8. Moat & competitive position
EXPD's moat is operational, not structural: a decades-honed, non-asset-based model with a distinctive branch-level profit-sharing compensation culture that aligns employees to unitary profitability, a proprietary integrated IT/network across 171 offices, and deep customs/trade-compliance expertise that is getting more valuable as tariffs and trade complexity rise. The evidence is in the returns — sustained ~30–40% ROE/ROCE is not achievable without a real edge. But it is a share-of-a-commodity-flow moat, not a pricing-power monopoly: forwarding is fragmented and competitive, and larger asset-light peers (DSV, Kuehne+Nagel) have scaled aggressively via M&A while EXPD grows organically.
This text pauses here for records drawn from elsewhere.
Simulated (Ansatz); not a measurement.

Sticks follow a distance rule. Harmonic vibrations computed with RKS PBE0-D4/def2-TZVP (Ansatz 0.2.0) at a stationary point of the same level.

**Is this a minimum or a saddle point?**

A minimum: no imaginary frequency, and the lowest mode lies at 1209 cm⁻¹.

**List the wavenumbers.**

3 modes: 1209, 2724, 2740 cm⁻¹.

Peer set (FMP-supplied, market cap): the direct forwarding/logistics comps are C.H. Robinson $22.4B (the closest peer) and J.B. Hunt $27.0B; XPO $24.2B and ZTO Express $18.3B round out transport. The rest of the FMP peer list are same-market-cap industrials rather than true business comps — AECOM $8.7B, Lennox $19.8B, MasTec $29.5B, Pentair $12.4B, Snap-on $21.3B, TransUnion $15.1B. Against C.H. Robinson, EXPD carries the higher-quality balance sheet and returns; against the group, it is the "quality at a premium multiple" option.
9. Management, capital allocation & guidance
Capital allocation (the standout): disciplined and shareholder-friendly for decades. FY25 returned ~$667M via buybacks + $207M dividends = ~$874M, i.e. more than the year's $813M net income, funded by FCF and the net-cash balance sheet. Share count fell from 149M (FY23) → 141M (FY24) → 135.8M (FY25) — a ~9% two-year reduction that is the EPS-growth engine. Dividend is modest (~$1.58/yr, ~0.9% yield, ~25% payout) and well-covered. Capex is deliberately minimal (~0.5% of revenue).
Insider activity: the most recent Form 4s (2026-06-15/17) are routine RSU dividend-equivalent awards to the CEO (Daniel R. Wall) and other officers — grants, not open-market buys or discretionary sales. No signal either way.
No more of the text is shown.